Privacy at Borders and Checkpoints
The Fourth Amendment to the U.S. Constitution protects all people within the United States from unreasonable stops and searches. While federal authorities enjoy broader powers at ports of entry, this power is not unlimited. However, the government has repeatedly developed programs—increasingly involving new technologies—that subject travelers to unreasonable stops and searches at the border, violating the basic tenets of our Constitution.
The government has asserted that U.S. Customs and Border Protection (CBP) officers may operate immigration checkpoints anywhere within 100 miles of the external boundary of the United States. This expanded border zone includes roughly two-thirds of the U.S. population and was established by the U.S. Department of Justice in 1953, when there were fewer than 1,100 Border Patrol agents around the country; today, there are over 21,000. The U.S. Supreme Court has held that these checkpoints can conduct only brief and limited inquiries into residency status and cannot be used predominantly for drug interdiction or other law enforcement efforts. Also, pursuant to the Fourth Amendment, no law enforcement or CBP agent may pull anyone over without a “reasonable suspicion” of wrongdoing (which is more than just a “hunch”) or search a vehicle without a warrant or “probable cause” (which is a reasonable belief, based on the circumstances, that an immigration violation or crime has occurred). However, at checkpoints every day, border agents are unlawfully stopping, interrogating, and searching individuals with no suspicion of wrongdoing, and often in racially biased ways.
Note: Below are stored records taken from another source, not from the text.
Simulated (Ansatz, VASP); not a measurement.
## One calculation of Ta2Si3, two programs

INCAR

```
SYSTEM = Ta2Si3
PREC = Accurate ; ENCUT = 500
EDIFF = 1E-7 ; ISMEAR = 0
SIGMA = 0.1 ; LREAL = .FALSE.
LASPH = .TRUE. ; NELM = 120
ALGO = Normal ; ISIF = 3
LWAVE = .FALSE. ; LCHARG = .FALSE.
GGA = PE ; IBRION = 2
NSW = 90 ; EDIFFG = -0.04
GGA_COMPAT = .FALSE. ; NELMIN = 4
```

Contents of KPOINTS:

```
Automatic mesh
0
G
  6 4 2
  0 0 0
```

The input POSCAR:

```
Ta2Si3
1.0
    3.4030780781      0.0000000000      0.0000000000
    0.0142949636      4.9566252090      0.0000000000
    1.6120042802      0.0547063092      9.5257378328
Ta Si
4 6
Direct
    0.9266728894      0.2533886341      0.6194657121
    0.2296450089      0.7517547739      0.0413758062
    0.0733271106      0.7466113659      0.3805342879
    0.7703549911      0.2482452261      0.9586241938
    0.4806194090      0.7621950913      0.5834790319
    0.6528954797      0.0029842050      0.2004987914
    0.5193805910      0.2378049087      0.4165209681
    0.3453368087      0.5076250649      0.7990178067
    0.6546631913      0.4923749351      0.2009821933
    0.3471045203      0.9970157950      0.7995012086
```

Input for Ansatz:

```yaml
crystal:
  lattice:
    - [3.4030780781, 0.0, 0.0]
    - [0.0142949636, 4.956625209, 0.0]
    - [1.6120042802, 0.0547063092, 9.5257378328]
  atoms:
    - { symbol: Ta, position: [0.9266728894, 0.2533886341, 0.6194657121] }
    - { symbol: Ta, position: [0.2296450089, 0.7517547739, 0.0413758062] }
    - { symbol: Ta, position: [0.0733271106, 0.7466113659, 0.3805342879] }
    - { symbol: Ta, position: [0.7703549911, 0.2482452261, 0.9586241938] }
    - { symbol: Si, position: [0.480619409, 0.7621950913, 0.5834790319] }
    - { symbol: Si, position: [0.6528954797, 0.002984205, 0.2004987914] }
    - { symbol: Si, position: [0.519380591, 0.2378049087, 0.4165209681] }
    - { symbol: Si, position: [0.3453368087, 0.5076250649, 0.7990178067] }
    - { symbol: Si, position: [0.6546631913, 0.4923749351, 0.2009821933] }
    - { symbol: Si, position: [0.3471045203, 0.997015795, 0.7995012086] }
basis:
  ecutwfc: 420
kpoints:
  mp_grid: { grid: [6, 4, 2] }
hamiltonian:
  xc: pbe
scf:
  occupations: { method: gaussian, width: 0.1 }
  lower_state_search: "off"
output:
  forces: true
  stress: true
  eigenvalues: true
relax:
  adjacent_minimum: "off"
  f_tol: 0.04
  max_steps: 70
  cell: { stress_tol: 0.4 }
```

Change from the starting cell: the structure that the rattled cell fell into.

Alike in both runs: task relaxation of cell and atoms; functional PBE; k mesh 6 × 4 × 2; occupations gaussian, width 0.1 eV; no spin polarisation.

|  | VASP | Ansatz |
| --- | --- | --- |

These alarming and unconstitutional practices coincide with the spread of other border-related powers, exacerbating government intrusion into our private lives. Examples include suspicionless searches of electronic devices, watchlist and database systems, advanced identification and tracking systems, and intrusive technological schemes (such as a “virtual border fence” and surveillance drones). The government’s dragnet approach to immigration and law enforcement both at the border and farther inland is one that turns us all into suspects. The ACLU has documented border and checkpoint rights violations and continues to file lawsuits to defend our right to privacy against government abuses of power.